FCA to require ‘risk warnings’ on crypto as UK tightens regulation

Crypto firms face advertising risk warnings, referral bans, and a 24-hour cooling off period under new FCA rules.

FCA to require ‘risk warnings’ on crypto as UK tightens regulation

Cover art/illustration via CryptoSlate. Image includes combined content which may include AI-generated content.

The U.K.’s Financial Conduct Authority (FCA) announced that from October 1, crypto would be classified as “restricted mass market investments,” a category reserved for higher-risk investment products.

Under the new designation, advertisers and crypto firms face a raft of requirements, including promotional material to contain “clear risk warnings,” bans on incentives such as referrals and new joiner bonuses, and the implementation of a 24-hour cooling-off period.

FCA examples of risk warnings include notification not to expect protection if something goes wrong and “[be] prepared to lose all the money you invest.”

The FCA’s Executive Director of Consumers and Competition, Sheldon Mills, told The Guardian that investors must understand that cryptocurrency is a largely unregulated industry, meaning there is no safety net when things go wrong. He added:

“It is up to people to decide whether they buy crypto. But research shows many regret making a hasty decision. Our rules give people the time and the right risk warnings to make an informed choice.”

Figures from the FCA showed that estimates on U.K. crypto ownership more than doubled between 2021 and 2022, with 10% of survey respondents reporting owning cryptocurrency.

However, crypto crime is also on the up. The FCA reported that 1,619 scam instances occurred in 2019, climbing to 6,372 in 2021 – representing a nearly 300% increase in cases.

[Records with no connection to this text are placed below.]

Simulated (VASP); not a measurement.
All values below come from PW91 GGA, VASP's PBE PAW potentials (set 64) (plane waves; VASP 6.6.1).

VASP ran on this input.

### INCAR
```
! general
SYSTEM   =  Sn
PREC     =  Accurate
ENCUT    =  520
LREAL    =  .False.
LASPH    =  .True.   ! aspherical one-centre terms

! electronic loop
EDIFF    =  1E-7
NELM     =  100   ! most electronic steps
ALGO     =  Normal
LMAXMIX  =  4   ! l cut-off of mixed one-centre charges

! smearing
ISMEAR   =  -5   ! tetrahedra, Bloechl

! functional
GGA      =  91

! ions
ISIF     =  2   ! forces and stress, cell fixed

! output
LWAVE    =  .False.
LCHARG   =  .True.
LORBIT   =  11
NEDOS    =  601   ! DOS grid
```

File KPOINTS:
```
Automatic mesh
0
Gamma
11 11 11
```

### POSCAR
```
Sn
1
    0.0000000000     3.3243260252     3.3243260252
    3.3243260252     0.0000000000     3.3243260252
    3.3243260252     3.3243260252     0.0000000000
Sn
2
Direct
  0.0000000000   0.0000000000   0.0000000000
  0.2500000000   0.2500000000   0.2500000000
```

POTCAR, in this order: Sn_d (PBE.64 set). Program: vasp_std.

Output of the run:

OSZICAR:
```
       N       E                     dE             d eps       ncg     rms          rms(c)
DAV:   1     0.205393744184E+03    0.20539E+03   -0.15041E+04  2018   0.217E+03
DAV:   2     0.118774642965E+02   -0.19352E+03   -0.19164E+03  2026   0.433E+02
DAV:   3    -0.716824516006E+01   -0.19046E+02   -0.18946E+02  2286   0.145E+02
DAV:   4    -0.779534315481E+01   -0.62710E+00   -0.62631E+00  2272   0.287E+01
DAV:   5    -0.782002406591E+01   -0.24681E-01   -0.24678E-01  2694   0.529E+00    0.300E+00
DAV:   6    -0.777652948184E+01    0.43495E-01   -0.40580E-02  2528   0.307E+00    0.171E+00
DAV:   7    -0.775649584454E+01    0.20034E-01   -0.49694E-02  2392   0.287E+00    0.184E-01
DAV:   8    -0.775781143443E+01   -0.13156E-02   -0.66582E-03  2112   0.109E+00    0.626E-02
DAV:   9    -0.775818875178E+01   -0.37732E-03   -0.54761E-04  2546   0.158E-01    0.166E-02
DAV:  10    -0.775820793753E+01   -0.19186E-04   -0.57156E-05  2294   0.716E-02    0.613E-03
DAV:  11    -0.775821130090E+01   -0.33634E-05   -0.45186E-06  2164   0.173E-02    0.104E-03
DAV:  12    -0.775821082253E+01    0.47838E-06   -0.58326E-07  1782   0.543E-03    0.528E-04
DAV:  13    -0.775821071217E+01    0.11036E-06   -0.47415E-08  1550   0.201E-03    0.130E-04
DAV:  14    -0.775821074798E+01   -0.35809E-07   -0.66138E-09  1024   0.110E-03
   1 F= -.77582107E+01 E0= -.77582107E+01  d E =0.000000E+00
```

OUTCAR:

U.K. crypto regulation coming

The Financial Services and Markets Bill is nearing the final stages of passing into law. It represents a significant shakeup of financial law, giving the FCA and Prudential Regulation Authority (PRA) greater authority to govern the financial sector, including the crypto industry.

A key component of the Bill is the inclusion of crypto within the U.K.’s regulatory framework. Although it appears the FCA is taking a cautious approach to digital assets, Rohit Bhosale, Digital Bank Specialist at Persistent Systems, said the Bill was “a great step forward.” He added:

“With this development, I can see more and more people venturing into the crypto space.”

Breaching the FCA’s “restricted mass market investments” rules could result in a two-year prison sentence and a fine.